6.2 Banking Protocols

  • NPP (New Payments Platform) integration for real-time PayID transfers

  • BPAY protocol compliance for bill payment processing

  • SWIFT/BIC connectivity for international wire transfers

  • Card scheme protocols (Visa, Mastercard) for debit and credit card operations

  • CDR (Consumer Data Right) APIs for open banking data sharing

6.3 Cryptographic Trust Model

selfdriven.money implements a three-layer trust architecture:

  • Layer 1 — Key Events: KERI provides the root of trust. Every identity operation is recorded in an append-only key event log, witnessed by a distributed network.

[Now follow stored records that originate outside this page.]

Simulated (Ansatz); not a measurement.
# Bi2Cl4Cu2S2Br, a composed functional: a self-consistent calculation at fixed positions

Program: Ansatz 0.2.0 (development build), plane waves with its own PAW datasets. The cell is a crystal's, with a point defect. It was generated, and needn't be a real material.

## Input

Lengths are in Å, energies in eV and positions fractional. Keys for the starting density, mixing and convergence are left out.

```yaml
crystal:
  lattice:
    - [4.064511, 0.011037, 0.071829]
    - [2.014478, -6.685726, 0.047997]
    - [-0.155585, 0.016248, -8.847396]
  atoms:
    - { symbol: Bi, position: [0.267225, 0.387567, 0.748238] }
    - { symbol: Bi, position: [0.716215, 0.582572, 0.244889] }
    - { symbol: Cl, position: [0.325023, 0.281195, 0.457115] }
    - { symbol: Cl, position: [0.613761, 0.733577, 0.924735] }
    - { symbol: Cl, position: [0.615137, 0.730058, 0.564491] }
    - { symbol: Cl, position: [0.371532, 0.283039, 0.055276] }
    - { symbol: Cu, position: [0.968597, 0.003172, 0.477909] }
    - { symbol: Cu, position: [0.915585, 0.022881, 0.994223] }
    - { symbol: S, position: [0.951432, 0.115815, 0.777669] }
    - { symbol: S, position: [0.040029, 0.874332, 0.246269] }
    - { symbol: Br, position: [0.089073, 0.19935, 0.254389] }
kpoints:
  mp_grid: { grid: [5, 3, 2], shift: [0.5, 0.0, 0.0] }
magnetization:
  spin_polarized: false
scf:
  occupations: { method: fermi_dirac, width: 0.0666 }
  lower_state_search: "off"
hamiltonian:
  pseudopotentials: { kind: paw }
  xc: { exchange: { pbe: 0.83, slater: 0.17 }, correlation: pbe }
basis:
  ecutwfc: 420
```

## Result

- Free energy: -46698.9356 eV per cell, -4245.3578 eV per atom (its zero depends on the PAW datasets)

  • Layer 2 — Credentials: ACDC credentials attest to specific claims (KYC status, account authority, transaction limits) anchored in the KERI trust layer.

  • Layer 3 — Transactions: Banking transactions reference the credential layer. Every transfer, payment, or account operation carries a cryptographic link to the authorising identity and its credentials.

7. Sustainability

Sustainability ensures selfdriven.money can operate indefinitely without compromising its principles. It covers financial viability, resource stewardship, and long-term resilience.

7.1 Revenue Model

  • Net interest margin on deposits and lending (home loans, personal loans)

  • Interchange revenue from card transactions (Visa Debit, Mastercard Platinum)

  • Foreign exchange margin on international transfers

  • Premium account features (enhanced spending insights, multi-sig treasury, agent delegation)

  • Credential issuance and verification services for business customers

7.2 Capital Adequacy

As an APRA-regulated ADI, selfdriven.money maintains capital reserves per Basel III requirements. The sustainability area owns capital planning, stress testing, and liquidity management. Unique to selfdriven.money: reserve positions are transparently attested via ACDC credentials, giving depositors cryptographic proof of capital backing.

7.3 Environmental Sustainability

Built on Cardano’s proof-of-stake blockchain (consuming a fraction of the energy of proof-of-work systems), selfdriven.money’s infrastructure aligns with ESG commitments. The NuNet decentralised compute integration further reduces reliance on hyperscale cloud providers.

8. Processes

Processes define the operational workflows that deliver banking services reliably, compliantly, and at scale.

8.1 Core Banking Operations

  • Account origination: KERI AID creation → passkey registration → ACDC KYC credential issuance → BSB/account number assignment → PayID registration

  • Transaction processing: Real-time settlement via NPP, batch settlement for BPAY, T+1 for international transfers. Every transaction signed by the customer’s KERI AID.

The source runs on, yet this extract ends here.